A massive expansion of distributed generation is one element of delivering electrons tomorrow – directly to consumers. A related element will be storing it over several intervals of time as well. Batteries are already a significant player in power markets, in particular for voltage and frequency regulation in very short time periods (sometimes no more than seconds at a time).  In some markets, such as California and increasingly, Texas, batteries also now shift power at gigawatt scale intra-day, storing during hours of high renewable generation and discharging as grid demand rises rapidly. 

The future grid will need not only much more of this well-demonstrated storage, to the tune of terawatt-hours globally. It will also need storage that can enable the grid to ride through longer periods of low renewable generation – say, during the low-wind doldrums or prolonged clouds that frequent Northern Europe’s grids.  That long-duration storage will be needed not just for days, but potentially weeks.  In coming decades, grids will also need to store energy between seasons, well beyond the capability of today’s storage technologies. 

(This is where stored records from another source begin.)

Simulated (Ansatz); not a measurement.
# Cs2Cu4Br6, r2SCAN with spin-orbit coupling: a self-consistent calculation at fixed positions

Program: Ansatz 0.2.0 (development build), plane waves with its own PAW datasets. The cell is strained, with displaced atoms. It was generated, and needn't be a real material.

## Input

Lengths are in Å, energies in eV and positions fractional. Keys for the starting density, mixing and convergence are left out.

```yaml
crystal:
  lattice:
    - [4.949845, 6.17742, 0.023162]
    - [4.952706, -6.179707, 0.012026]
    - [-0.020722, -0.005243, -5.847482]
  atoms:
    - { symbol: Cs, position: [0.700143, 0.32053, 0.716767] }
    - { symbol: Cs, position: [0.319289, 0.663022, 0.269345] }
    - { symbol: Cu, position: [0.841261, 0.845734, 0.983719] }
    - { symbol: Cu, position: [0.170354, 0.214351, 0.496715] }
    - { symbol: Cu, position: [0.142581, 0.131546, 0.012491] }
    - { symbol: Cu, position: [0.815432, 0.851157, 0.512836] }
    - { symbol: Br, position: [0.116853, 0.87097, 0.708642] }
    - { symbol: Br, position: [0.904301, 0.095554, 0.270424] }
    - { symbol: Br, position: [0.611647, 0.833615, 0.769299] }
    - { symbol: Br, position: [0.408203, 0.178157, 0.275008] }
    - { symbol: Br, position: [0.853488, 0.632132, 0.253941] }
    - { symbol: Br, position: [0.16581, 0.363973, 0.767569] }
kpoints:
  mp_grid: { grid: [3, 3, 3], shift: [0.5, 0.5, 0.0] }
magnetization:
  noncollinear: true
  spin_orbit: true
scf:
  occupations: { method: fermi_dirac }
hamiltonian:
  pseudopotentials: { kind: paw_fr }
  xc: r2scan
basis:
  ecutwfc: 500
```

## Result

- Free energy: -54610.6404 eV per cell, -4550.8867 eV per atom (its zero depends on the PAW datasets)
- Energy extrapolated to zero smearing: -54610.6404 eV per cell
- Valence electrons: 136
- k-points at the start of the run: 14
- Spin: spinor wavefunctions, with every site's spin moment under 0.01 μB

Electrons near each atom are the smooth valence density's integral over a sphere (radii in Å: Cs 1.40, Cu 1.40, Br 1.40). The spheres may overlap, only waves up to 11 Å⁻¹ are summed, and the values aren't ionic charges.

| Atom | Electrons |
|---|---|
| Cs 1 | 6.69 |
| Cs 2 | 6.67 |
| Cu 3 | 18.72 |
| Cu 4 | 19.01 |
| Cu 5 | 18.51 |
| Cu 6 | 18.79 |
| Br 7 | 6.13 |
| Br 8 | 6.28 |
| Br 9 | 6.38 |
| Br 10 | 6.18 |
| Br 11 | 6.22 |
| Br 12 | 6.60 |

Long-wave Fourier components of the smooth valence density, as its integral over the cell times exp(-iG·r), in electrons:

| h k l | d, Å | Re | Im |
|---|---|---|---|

Voyager believes there will be fundable innovation in:  

  • Battery chemistry innovations that will better suit today’s lithium-ion technologies to specific applications in the grid 
  • Battery management systems that allow for faster response times, better prediction of impending faults or failures, and analytics that allow for greater revenue streams
  • Development of fleets of assets that solve specific energy storage problems, or create specific energy storage opportunities, market by market
  • Energy generation and energy storage as a physical hedge and software to orchestrate their market transactions, given dramatic arbitrage opportunities across the time-value of electricity delivery and consumption.
From vehicle to grid

Stationary energy storage is not the only fleet of batteries that will integrate in units of hundreds of millions. Every modern electric vehicle is obviously a source of power demand – and can also be a source of power supply. Electric vehicles have the potential to replace the fixed infrastructure of electricity delivery – the poles and wires of the grid – to become power plants on wheels.

Voyager recognizes opportunities in:  

  • Smart systems for managing power flow to and from vehicle-to-grid ready electric cars and commercial vehicles 
  • Transactive platforms that network a fleet of vehicles at any relevant size – a neighborhood, a town, a city, an interconnection node
  • Clever revenue tie-ins that incentivize vehicle owners to charge and discharge during times of peak value for the grid and individual electricity buyers
Transmitting 

Bulk transmission is the ne plus ultra of deep decarbonization in the global power system. Distributed generation can only go so far in providing power at the continents-wide scale it will be needed to not only replace all of today’s demand for electrons, but a 3- to 4-fold increase in total power generation globally by 2050. We will need wires, many of them, built as quickly and thoughtfully as possible.

The buildout of transmission in and of itself is not venture-scale.  It is capital-intensive, highly regulated, and equally range-bound in its likely financial returns. Substantial though its cashflows can be, the business of wires themselves is not the ideal place for early-stage venture to deploy capital. There are technology-based roles for early-stage capital, however. 

Voyager believes that profitable businesses can emerge in: 

  • Elegant platforms for planning, permissioning, and engaging the public on transmission and generation build-out
  • Hardware and software for maintaining our existing grid under increasingly stressful environmental conditions 
  • Platforms for anticipating and ideally, mitigating risks from disruption, outage, or power surges
Delivering electrons tomorrow: connecting

One concept is obvious throughout this letter: tomorrow’s electrons will not just be delivered, they will be connected. That connection is literal, of course, as electrons flow from source to demand, but it is figural as well. Transactions are a connection, as are decisions about time and place of dispatch. 

Fundamentally, connection is a matter of creating opportunity. In the one-way flow of electrons that defines the first century of the global electricity system, there is a network that generates, maintains, and balances power. That network provides electrons, but it is entirely suited to be a platform on which others can build.  

In other words, a massive opportunity in delivering electrons tomorrow will be in enabling new layers of connection that today link all these vital but separate opportunities together. That means going beyond SCADA, and towards something more like Plaid – an API on which many other products, services, and benefits can be built. 

Delivering electrons tomorrow will still involve generators, wires, and meters.  Voyager believes that the value of that delivery will come not just from energy provided, but from connections created.